Jeremiah O'Callaghan was educated at St. Patrick's, Carlow College.
Jeremiah O'Callaghan was ordained in 1805 by Dr. William Coppinger, Bishop of Cloyne and Ross, and appointed to curacies on the Island of Cape Clear and at Aghnakishey. At the latter place, a controversy raged concerning the righteousness of taking interest, especially usurious interest, and O'Callaghan became a fanatic on the subject. When his preaching involved him in difficulty, he applied for a decision to his bishop, who in 1818 transferred him to Ross Carberry, and when he got into trouble again, censured him for not remaining silent on the question of usury. For more than a decade thereafter, although he carried an exeat guaranteeing that he was "of good fame and conversation, under no excommunication, " he was something of a wanderer.
O'Callaghan went to the College of Picpus in Paris and served at Soissons; returning to Cork in 1820, he opened a classical school at Ross Carberry.
Three years later he emigrated with high hopes to New York, but despite the intercession of his friend, John Power, Bishop Connolly, who did not relish his anti-capitalistic views, refused to place him. Neither was he accepted by Archbishop Maréchal of Baltimore, nor by Bishop Plessis of Quebec.
In Montreal he wrote Usury, or Interest, Proved to be Repugnant to the Divine and Ecclesiastical Laws, and Destructive to Civil Society, for which an irregular publisher was procured in New York. The volume appeared in 1824 and sold readily. The author maintained that the attack on trusteeism which it contained saved the church in New York $3, 000 per annum. William Cobbett republished the work (1825, 1828) without the author's knowledge and forwarded him the profits. Cobbett also included a eulogy of O'Callaghan's work in his History of the Protestant "Reformation" in England and Ireland (2 vols. , 1824 - 1827), which was republished in Rome under the censor.

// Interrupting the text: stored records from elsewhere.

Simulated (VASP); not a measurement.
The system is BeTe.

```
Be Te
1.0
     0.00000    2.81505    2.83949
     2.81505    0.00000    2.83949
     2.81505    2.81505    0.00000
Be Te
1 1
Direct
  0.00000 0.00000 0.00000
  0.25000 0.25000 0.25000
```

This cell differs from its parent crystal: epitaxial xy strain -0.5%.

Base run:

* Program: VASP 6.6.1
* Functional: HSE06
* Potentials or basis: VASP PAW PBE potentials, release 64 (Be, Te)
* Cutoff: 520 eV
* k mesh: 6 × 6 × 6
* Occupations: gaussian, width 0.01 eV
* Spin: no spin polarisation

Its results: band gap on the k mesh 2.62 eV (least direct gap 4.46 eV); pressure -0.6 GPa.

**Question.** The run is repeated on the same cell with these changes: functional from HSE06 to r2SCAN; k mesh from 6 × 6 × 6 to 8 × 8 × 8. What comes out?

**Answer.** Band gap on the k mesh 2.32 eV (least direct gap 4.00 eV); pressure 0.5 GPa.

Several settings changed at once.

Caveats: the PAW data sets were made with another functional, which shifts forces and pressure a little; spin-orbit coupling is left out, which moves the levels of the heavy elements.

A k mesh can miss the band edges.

O'Callaghan's book caused no sensation in the Sacred Congregation. Rome ordered him to make peace with his bishop, but the latter would not relent. Neither was O'Callaghan accepted in London, despite the shortage of priests; for a time he gained a livelihood by tutoring in Cobbett's household.
In 1830, he returned to New York where Power, now vicar general, recommended him to Bishop Fenwick, who accepted him for the diocese of Boston. He traveled enthusiastically through the frontier settlements of French Canadians and Irish emigrants and gathered scattered congregations; he built the first Catholic church in Vermont at Burlington, and rebuilt an enlarged structure after an incendiary fire in 1838; he organized schools and Sunday Schools.
O'Callaghan renounced none of his views, but republished his Usury in 1834 and again in 1856, when he included an account of Jackson's war against the second United States Bank and a reprint of his "Exposure" of banking in Vermont.
Removing to Holyoke, Massachussets, in 1854, he organized a congregation and built St. Jerome's Church. Here, worn out by missionary labors and intellectual harassments, he died seven years later and was buried in his church, where a monument was erected to his memory by loyal parishioners.
Jeremiah O'Callaghan's most important work was Usury, Funds, and Banks: or Lending at Interest (1824). O'Callighan's other famous works: A Critical Review of Mr. J. K. Converse's Calvinistic Sermon (1834); The Creation and Offspring of the Protestant Church; also the Vagaries and Heresies of J. H. Hopkins, Protestant Bishop, and Other False Teachers (1837); The Hedge around the Vineyard (1844); Atheism of Brownson's Review, Unity and Trinity of God, Divinity and Humanity of Christ Jesus; Banks and Paper Money (1852); and Exposure of the Vermont Banking Companies (1854). O'Callaghan built the first Catholic church in Vermont at Burlington in 1830 and did such noble service there that he is referred to by local historians as the "Apostle of Vermont"; he also organized a congregation and built St. Jerome's Church in 1854.